The World Banks predicts the Philippines will continue to be the fastest-growing economy in Southeast Asia.
Gross domestic product (GDP) growth is expected to hit 6.7 percent this year and the next before moderating to 6.5 percent in 2020. The estimates, however, are all lower than the government’s 7.0-8.0 target.
On average, The Washington-based multilateral lender expects Philippine GDP to grow by 6.6 percent from 2018 to 2020, higher than Thailand’s 3.5 percent, Vietnam’s 6.5 percent, Indonesia’s 5.3 percent and Malaysia’s 4.9 percent.
Despite these improvements, the World Bank said Manila continues to face “vulnerabilities” in its financial sectors, with fast credit growth.
The Bank also reported that investment growth declined from earlier record-high rates in the Philippines, as front-loaded investment spending eased.
The World Bank last month upgraded its economic growth forecast for the Philippines to 6.7 percent from the previous estimate of 6.6 percent “to reflect recent economic trends.”

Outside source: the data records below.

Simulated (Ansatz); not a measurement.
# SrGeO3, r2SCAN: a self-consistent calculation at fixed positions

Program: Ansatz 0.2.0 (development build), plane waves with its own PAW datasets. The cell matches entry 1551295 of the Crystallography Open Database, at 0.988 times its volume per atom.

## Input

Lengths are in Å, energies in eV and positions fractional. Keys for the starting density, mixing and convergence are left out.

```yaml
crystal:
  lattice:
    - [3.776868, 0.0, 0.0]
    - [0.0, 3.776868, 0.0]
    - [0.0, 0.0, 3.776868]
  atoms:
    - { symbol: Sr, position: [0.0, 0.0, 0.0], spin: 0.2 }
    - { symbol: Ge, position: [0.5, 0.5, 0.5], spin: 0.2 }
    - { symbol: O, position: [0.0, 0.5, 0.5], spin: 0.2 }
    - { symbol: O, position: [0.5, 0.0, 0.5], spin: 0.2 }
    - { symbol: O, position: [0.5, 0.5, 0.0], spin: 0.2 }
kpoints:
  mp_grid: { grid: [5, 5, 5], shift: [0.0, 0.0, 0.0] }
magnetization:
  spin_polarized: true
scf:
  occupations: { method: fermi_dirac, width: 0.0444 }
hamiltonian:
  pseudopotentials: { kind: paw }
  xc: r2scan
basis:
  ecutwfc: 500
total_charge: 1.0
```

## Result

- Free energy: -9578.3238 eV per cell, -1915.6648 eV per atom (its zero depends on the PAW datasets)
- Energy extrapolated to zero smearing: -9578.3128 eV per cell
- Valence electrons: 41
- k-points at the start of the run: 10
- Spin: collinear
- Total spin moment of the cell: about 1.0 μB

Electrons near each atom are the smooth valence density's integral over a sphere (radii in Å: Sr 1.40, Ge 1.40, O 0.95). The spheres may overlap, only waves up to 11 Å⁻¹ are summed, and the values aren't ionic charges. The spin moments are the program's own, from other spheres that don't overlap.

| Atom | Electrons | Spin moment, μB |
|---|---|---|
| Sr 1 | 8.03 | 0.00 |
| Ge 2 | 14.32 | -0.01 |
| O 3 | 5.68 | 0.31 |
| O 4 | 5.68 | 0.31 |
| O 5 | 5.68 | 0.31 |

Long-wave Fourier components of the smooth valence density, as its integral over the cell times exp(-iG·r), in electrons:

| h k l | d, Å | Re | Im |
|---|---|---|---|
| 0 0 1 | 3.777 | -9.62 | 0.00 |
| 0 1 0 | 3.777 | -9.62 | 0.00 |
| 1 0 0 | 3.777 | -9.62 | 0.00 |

“If investment growth accelerates faster along with increased spending in public infrastructure, economic expansion can be even higher in 2017 and 2018 and exceed the current projection of 6.7 percent,” said Birgit Hansl, World Bank Lead Economist for the Philippines.
The country’s GDP registered a solid 6.9 percent growth rate in the third quarter of 2017, putting the economy on track to meet the government’s 6.5-7.5 percent full-year target.
The government will announce the 2017 fourth-quarter and full-year GDP performance on January 25.